Trade Size vs Total Account Value

How many people here increase their trade size as their account value grows? To me, it seems like a key part in exponentially increasing the growth of your account. If you are trading $100 lots with $5,000, fine… but once you get up to a $10,000 account value and you are stil only trading the same amount, it seems like you are wasting your resources and potential gains.

How often should you increase trade size? Every single trade as your account grows? For example, say you start with $5,000 and you trade a $100 lot (2% of account value) and make $250 profit back on your trade. Should your next trade be a $105 lot?

Or do you just increase your lot size with benchmarks such as every $1,000 that your account value increases?

I increase my trade amounts proportional to my account growth. That is the true power of compounded returns.

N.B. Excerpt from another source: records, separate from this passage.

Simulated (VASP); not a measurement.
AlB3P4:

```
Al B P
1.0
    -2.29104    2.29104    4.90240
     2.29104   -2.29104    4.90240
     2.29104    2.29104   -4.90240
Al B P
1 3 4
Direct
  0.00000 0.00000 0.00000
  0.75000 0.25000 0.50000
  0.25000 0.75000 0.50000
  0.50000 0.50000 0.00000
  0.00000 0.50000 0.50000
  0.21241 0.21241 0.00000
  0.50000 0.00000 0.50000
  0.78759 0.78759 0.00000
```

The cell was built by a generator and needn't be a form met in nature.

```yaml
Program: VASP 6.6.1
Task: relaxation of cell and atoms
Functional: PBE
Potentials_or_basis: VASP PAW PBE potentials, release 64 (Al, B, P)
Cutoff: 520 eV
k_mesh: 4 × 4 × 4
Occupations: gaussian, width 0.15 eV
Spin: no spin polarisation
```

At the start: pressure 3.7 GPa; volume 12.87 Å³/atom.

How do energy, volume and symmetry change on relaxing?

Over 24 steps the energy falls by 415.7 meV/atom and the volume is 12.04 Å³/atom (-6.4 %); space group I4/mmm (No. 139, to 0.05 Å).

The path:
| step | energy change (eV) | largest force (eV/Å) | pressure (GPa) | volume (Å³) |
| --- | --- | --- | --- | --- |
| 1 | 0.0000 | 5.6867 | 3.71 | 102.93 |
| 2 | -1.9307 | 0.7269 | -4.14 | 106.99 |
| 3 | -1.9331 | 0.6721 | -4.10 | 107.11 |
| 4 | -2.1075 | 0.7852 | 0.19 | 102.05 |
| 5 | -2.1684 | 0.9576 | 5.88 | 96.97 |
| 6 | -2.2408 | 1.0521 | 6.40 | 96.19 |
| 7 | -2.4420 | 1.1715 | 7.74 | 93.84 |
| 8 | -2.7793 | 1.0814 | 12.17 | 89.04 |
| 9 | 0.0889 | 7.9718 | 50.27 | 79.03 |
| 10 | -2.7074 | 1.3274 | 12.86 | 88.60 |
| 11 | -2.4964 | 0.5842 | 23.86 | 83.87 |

The standard advice coming from stocks trading
is a sound one for FX as well. Money management
of 1-2% risk of available equity is a good one
on top of making sure 90% of the margin is available.
I would opt for 1% risk with 90% margin free.
Meaning, you should have no more than 10 trades
open concurrently at 1%. And always risk 1%
per trade and have no more than 10 trades open
at any given time. Which also means 10 different
currency pairs open concurrently. Free margin is more
important than anything else which is always ignored by
newbies. They hedge left and right, open up
ton of trades left and right, have no clue what PIP
movement per 1.0 lot would trigger a margin call.

Very clear and helpful answer there.

Thanks, that cleared up something else… people always say risk 1% of your account and keep 90% margin, but I never understood how that could work for both at once… because when I invest about 6% of my account I still have 800%+ margin free.

JonnyFX;
Thank you very much for clearing that up I had heard it time and time again but never completly understood its full meaning! Its small stupid things that can have a profound impact on trading and I’ld like to understand as many as possible.

Thanks to people like you I have learned a great deal on this site in far shorter time then on any other website/message board. Again thank you!

Yarcofin I’m going to have to agree with mytwopips. Not only does it compound positive investment but it will also throttle back your losses. lets say you loose $100 on the first trade, youl probibly only loose $95 on the second trade with the same pip-loss. That is of course assuming you don’t back down on your trade lots in a loosing streak.

I trade 2% of my account balance.

Available equity divided by your used margin = misleading inflated margin level percentage displayed on the platform. If you are going to open up more trades and use more margin and not take into account the potential drawdown on all of the pairs that are open, you are in danger of triggering a margin call. In fact, this is how most margin calls wipe out most traders’ accounts. They only look at the inflated margin level percentage and do not take into account what amount of drawdown each open pairs can take before getting a margin call which is a disaster in trading. It simply wipes out your account because your broker closes all open trades. You are getting a margin call in the first place because majority of your trades are in the negative. Margin call is a disaster to be avoided at all times. So rather than stare at the inflated margin level percentage like all newbies do and get a false sense of security, calculate what actual PIP value it would take, taking into account all trades open, to actually trigger a margin call. Calculate it on your actual free margin available. You may be shocked to realize that in some cases less than 100 PIP movement from each trades that are open will trigger a margin call so calculate your risk. This cannot be stressed enough for newbies.

Oh, so if your margin level percentage reads 800%, it simply means that your
available equity is currently 8 times greater than your margin used. That really doesn’t tell you anything else does it? Everyone needs to actually look at the actual real dollar amount of your free margin, total lots open currently and re-calculate your actual risk. And always think in terms of 100% being the top. And always safer to calculate your risk trade percentage on available equity. If you are confident of your open trades, then calculate it on your balance. And always maintain that risk and have a trade/lot quota. If your total risk is reached, do not open up more trades. Instead look for exit opportunities not more entry points. If your set quota is 2% per trade and max of 10% total, you should have no more than 5 trades going on at the same time. Then by doing a calculation of max of 10%, see what actual drawdown per trade/total lots open you can actually take before getting a margin call.